As previously documented here, The Black Alchemist was Andrew Collins’ self-published sleeper hit which kicked off a flurry of interest in psychic questing. His followup would actually get issued via Arrow, a mainstream publisher, and would be his magnum opus: whilst he had written accounts of psychic quests before and after, none would be as massive, wide-ranging, or take in such a broad picture of his questing career from its inception in 1979 to the book’s emergence in 1991. That book would be The Seventh Sword, perhaps the deepest dive you could take into psychic questing without getting up and actually dabbling in it yourself.
The book is divided into two parts. The first part constitutes Collins’ definitive account of the finding of the Green Stone and the associated Meonia Sword – as he’d previously recounted in his self-published pamphlet The Sword and the Stone, and as Graham Phillips and Martin Keatman detailed in The Green Stone. Far from redundant, this involves Collins going into the subject in substantially greater depth than any previous recounting of the story, and delving into subjects that Phillips and Keatman had only glancingly addressed.
The second part picks up a few years later and takes in a span of some six years; after Collins learns that the Meonia Sword was not a unique artifact, but part of a set of seven, bit by bit the other swords are uncovered. It turns out that the occultists who’d hidden them in past centuries had intended that they be used in a ritual known as the Form of the Lamb, to unfold at a location known as the Heart of the Rose, in order to herald the coming of the Messiah and other such high spiritual and utopian goals. Eventually six swords are discovered, leaving only the titular Seventh Sword – which, due to its association with the powers of darkness, was known as the Black Sword. The book concludes with Collins still searching for it and encouraging readers to help out in the quest.

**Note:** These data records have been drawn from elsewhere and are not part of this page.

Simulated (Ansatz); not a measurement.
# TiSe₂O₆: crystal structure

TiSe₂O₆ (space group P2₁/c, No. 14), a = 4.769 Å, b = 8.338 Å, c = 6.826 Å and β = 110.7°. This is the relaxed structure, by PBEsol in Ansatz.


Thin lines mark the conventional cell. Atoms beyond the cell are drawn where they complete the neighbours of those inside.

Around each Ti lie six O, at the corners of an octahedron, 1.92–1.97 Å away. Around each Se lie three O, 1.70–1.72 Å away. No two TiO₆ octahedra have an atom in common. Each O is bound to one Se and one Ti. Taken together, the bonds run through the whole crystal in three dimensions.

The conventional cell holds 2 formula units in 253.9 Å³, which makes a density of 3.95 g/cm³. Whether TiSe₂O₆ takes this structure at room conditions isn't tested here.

Over both parts, Collins and his allies must tangle not only with the difficulties of searching out the artifacts but also believe that they are opposed by a grand occult conspiracy – one which the Black Alchemist and his Friends of Hecate were only a local franchise of. With an Illuminati-esque level of power (and the appropriate tangled Masonic heritage), this conspiracy is never too far away. Can Collins and his questers avoid being ground down by… the Wheel???